Frustrated writers save New England from flood

Who needs sandbags when you've got unpublished manuscripts to sop up the water?

Published March 31, 2010 3:46PM (EDT)

An abandoned truck sits in flood water on Industrial Lane in West Warwick, R.I.,Tuesday, March 30, 2010. The Pawtuxet River is predicted to hit a record stage of 17.5 feet, eight feet above floor stage.  (AP Photo/Stew Milne) (AP)
An abandoned truck sits in flood water on Industrial Lane in West Warwick, R.I.,Tuesday, March 30, 2010. The Pawtuxet River is predicted to hit a record stage of 17.5 feet, eight feet above floor stage. (AP Photo/Stew Milne) (AP)

SEEKONK, Mass. When Armand St. Stephen, a recent graduate of Tulane University, heard that New England had been inundated with unprecedented spring rains, the New Orleans native who survived Hurricane Katrina decided to do something about it. "It's not enough to do a heckuva job," he says, recalling former President Bush's premature praise of FEMA Director Michael D. Brown. "You've got to do a helluva heckuva job."

Brown:  "We can appease the weather gods if we give them Baton Rouge."
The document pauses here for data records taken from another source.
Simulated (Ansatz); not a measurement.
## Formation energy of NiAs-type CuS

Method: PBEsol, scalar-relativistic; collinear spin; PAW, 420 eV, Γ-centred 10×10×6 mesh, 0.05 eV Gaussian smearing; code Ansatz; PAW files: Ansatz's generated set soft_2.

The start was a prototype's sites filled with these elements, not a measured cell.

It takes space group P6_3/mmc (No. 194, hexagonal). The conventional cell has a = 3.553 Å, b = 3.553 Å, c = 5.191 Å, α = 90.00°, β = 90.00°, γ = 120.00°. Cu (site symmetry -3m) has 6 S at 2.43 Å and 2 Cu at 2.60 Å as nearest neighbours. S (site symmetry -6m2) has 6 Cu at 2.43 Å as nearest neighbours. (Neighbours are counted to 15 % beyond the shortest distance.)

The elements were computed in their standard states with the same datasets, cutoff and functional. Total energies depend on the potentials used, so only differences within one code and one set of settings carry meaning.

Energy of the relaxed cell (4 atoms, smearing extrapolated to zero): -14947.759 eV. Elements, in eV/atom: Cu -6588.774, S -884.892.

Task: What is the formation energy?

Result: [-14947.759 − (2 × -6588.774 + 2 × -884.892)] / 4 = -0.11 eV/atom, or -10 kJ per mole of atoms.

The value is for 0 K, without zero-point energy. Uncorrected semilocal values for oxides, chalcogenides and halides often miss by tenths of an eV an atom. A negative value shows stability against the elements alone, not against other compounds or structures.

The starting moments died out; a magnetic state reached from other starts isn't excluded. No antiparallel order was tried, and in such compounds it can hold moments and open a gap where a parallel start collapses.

So St. Stephen, who earned his degree in creative writing, called up the Army Corps of Engineers and suggested a new and unlikely source of raw material: unpublished manuscripts by writers across America.

"When you mix a 400-page coming-of-age novel with a little flour, water and glue, you get a substance that makes a pretty darn good flood prevention device," said Chief Engineer Warren Lamont. "Of course, it looks like an elementary school science project, such as 'How a Volcano Works' or 'When Dinosaurs Walked the Earth', but we're not in the landscape gardening business here."

Federal Writers Project workers pretending to work

The idea of linking unpublished writers with reconstruction efforts has a Keynesian "multiplier" effect, according to David Simon, an economist at the University of Massachusetts-Seekonk. "If we can get underemployed writers -- and believe me, they're all underemployed -- to crank out a short story collection at prevailing wages, then use it to fuel a waste-to-energy plant, we will ease unemployment and cut our dependence on foreign oil."

Faulkner:  "Thanks to my Nobel Prize winnings, I can afford to maintain my savage tan."

St. Stephen is currently working on a three-volume family saga in the manner of William Faulkner's Yoknapatawpha County novels. "It's a stream of consciousness novel told through the voice of Darrell Suggins, the feeble-minded product of inbreeding between the offspring of a morganatic marriage between a scion of the old Southern dynasty and a syphilitic prostitute," he says. St. Stephens provided this reporter with a sample dependent clause from a sentence of his work-in-progress:

Yoo-Hoo Chocolate Soda Family Pack

. . . and it was not the knowingness or the beingness between the two who were the issue or the effluvium of their polar opposite forebears who yet shared the sameness and the oneness of the South yes the South with its crape myrtle and Yoo-Hoo Chocolate Soda and lightning bugs even though the drinking fountain yes the drinking fountain at Sonny Tufts Park in Atlanta had been shared yes shared by them illicitly and implictly even though serially and even though one was white and one black.

St. Stephen has been unable to find a publisher for the tome, and will ship his manuscript in three semi-trailer trucks to a processing plant in Shirley, Mass., where it will be mixed with uneaten fish sticks from the cafeteria at Bernie Carbo Junior High School to give it more substance.

Bernie Carbo

Other writers with specialized literary talents are excited about the program, and eager to participate. Dorothy Danville, an author of romantic novels disparagingly referred to as "bodice rippers" in the industry, has donated a 500-page draft of "Love's Conquering Climax" to the cause, after trying for several years to sell it to Harlequin Books. "Ms. Danville's works are very viscous, if I may use a 50-cent word," said Dick Martin, Director of Public Works for New Bedford, Mass. "People are using them for caulking, tuckpointing brick structures and roof tar."

Con Chapman, a Midwestern transplant to Boston, donated an unsold humor collection to Portland, Maine, which rejected the shipment when it failed to pass inspection. "Up here we like our humor dry," said City Manager Floyd Oehrke. "Bounty, the Quicker Picker-upper, is more absorbent and frankly funnier than what this guy puts out." 

On their way!

Chapman was undeterred, and said he would send a container-load of material from the Massport Marine Terminal in South Boston as soon as a ship large enough to carry it arrived in port. "And that," he noted proudly, "will be just my rejection letters."